How do we stay “fresh” on these issues, in ways that help us engage?

Dear Elinor:

Feeling passion about working on such important issues is great, and there’s every reason to feel urgency as well, since justice has waited too long already.

However, when our actions become driven by Parts rather than being undertaken by our whole Self, we can get burned out and we can also become less effective in the very areas where we need to be most influential.

How do you recognize this is happening? And what do you do then?

When actions come from the whole Self there is a calm, spacious quality, even when matters are urgent. We have a wider perspective, like we’re taking the longer view. This particular initiative might not work — and we’ll do our best. If it doesn’t, we’ll fight another day.

But when a Part has taken over, actions have a driven quality. There’s an anxious, “gotta gotta” feeling. A Part feels the immanence of failure and loss as a personal threat. From this unbalanced state, we can work too hard and forget to treat others with respect and curiosity.

What I’d recommend:

Start by acknowledging the Part, using the language of “I am sensing something in me feeling [angry, sad, desperate, exhausted…].”

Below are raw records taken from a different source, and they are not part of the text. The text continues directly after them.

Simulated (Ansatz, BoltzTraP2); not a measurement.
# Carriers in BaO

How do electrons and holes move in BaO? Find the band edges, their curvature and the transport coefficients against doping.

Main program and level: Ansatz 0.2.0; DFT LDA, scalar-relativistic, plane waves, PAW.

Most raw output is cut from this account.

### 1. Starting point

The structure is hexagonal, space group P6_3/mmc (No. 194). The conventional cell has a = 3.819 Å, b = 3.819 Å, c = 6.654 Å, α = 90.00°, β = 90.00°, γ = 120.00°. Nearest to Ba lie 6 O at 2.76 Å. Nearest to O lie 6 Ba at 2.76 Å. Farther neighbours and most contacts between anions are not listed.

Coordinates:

Or: “I am sensing something in me saying (for example) ‘I can’t do this any more’, and something else that says, ‘I have to push myself.'”

Now say a compassionate Hello to that Part of you, or each of them if there’s more than one. One at a time, imagine you are sitting next to it, to listen to how things are from its point of view. You are the compassionate listener. You are the space where each of your Parts (and feelings) can be the way they are.

If you’re working with a friend/colleague, this would be a great opportunity for a Focusing partnership. I predict you’ll come out of it more balanced and able to do more… from a balanced place.